I’m having a very hard time processing the outcome of the U.S. presidential election. On election night I was locked in at the Denver Elections Division working as a stringer for the Associated Press. This basically means that me and my partner were the first ones to get the votes from Denver County to the Associated Press so that they can put them into the official count for various news media to keep track of as the night progressed. So we were in the midst of it all, constantly checking and watching as the nation turned red.

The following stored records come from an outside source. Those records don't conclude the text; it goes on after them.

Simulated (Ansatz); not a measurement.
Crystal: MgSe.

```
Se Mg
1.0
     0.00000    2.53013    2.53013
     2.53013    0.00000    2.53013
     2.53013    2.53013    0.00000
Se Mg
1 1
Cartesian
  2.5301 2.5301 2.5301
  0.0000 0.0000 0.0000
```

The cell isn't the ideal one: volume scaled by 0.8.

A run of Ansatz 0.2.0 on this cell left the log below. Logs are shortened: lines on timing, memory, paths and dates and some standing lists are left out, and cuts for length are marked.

And, because we didn’t end up leaving the Elections Division until 2 a.m., the reality of what had just happened didn’t sink in until the next morning. And over the past few days it has been a whirlwind of anger, fear and sadness. And it’s getting worse. I feel as anxious as I ever have, simply waiting to see what will happen as the media continues to report on what will likely be Trump’s first actions and how they will affect the nation. So, I’ve been desperately trying to distract myself by cleaning, cooking, watching animal videos and reading uplifting stories about women. Despite Hillary’s loss and what that would have meant for women, many states ended up making history of their own by electing both women and minorities to major political positions. Here are just a few of those women, and to all that they will accomplish, despite the beliefs and actions of our soon-to-be president.
1. Ilhan Omar
This election was a season of firsts on a smaller scale beneath the presidential race. One of these was the election Ilhan Omar to the House of Representatives. Omar, born in Somalia, emigrated with her family to the United States after spending four years in a refugee camp in Kenya when the civil war erupted in their home country. Her family settled in Virginia before moving to Minneapolis. Omar was taught of the importance of democracy at a very early age, which led to her studies in political science and international studies at North Dakota State University.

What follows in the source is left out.